Parents should know that this movie has some very strong violence, including gang violence and sports violence. Characters are wounded and killed. A person in authority hits a kid in the juvenile facility. The characters in this movie have been found guilty of a variety of illegal acts involving drugs, gangs, and other crimes. There are references to domestic abuse and characters use strong and ugly language. Teenagers are parents. A strength of the movie is its portrayal of strong, loyal, and dedicated minority characters.


Families who see this movie should talk about what got these boys into trouble and what this program taught them. What does it mean to say that they needed to fill a void? How can you be loyal to a friend without getting into situations you know are wrong? How do we give people power over us when we don’t forgive them? Why does Sean stay out of the locker room in the last game’s half-time?

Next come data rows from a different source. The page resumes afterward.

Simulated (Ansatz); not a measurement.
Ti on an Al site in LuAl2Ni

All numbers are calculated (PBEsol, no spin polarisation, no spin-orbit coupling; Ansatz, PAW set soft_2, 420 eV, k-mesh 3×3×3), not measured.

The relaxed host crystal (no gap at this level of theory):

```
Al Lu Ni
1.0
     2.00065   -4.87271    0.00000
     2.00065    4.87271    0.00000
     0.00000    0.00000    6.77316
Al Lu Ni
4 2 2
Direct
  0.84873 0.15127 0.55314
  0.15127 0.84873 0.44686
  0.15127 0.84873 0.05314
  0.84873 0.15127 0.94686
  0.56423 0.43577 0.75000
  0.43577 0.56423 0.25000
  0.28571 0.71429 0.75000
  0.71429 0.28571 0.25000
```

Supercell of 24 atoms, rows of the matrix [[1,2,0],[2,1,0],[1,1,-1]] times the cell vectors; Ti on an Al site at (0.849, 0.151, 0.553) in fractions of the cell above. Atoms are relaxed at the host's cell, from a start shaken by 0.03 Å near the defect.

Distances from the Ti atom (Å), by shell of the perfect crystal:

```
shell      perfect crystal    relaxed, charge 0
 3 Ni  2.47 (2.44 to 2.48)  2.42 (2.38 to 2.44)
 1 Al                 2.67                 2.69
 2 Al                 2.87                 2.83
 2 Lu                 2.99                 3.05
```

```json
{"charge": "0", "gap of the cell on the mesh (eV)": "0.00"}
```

Families who enjoy this movie will also enjoy the 1993 documentary about the real-life Sean Porter, as well as The Longest Yard (the original is a far better movie than the Adam Sandler remake), M*A*S*H, The Dirty Dozen, and Greenfingers (all with mature material).

The Last Kiss

posted by jmiller
B-
Lowest Recommended Age:Mature High Schooler
MPAA Rating:Rated R for sexuality, nudity and language.
Movie Release Date:2006
DVD Release Date:2007

A man tells his pregnant girlfriend he will marry her when she can name three couples who have been happy together for more than five years. She offers her parents and “that cute couple from the pond.” He reminds her that ducks don’t count.


Fans of Zach Braff may be disconcerted to see him as Michael, a more complex and unlikeable character than his sweet and adorably lost characters in “Scrubs” and Garden State. But that is a function of his character’s age and situation more than his personality. Michael is 29 years old and his girlfriend is pregnant. The stakes are much higher. Bad decisions will have devastating consequences. And that is what makes it interesting. Although at first it has the feel of a safe romantic comedy-drama, this is not an “almost” story. People inflict great pain on each other, and we don’t get a lot of tidy happy endings.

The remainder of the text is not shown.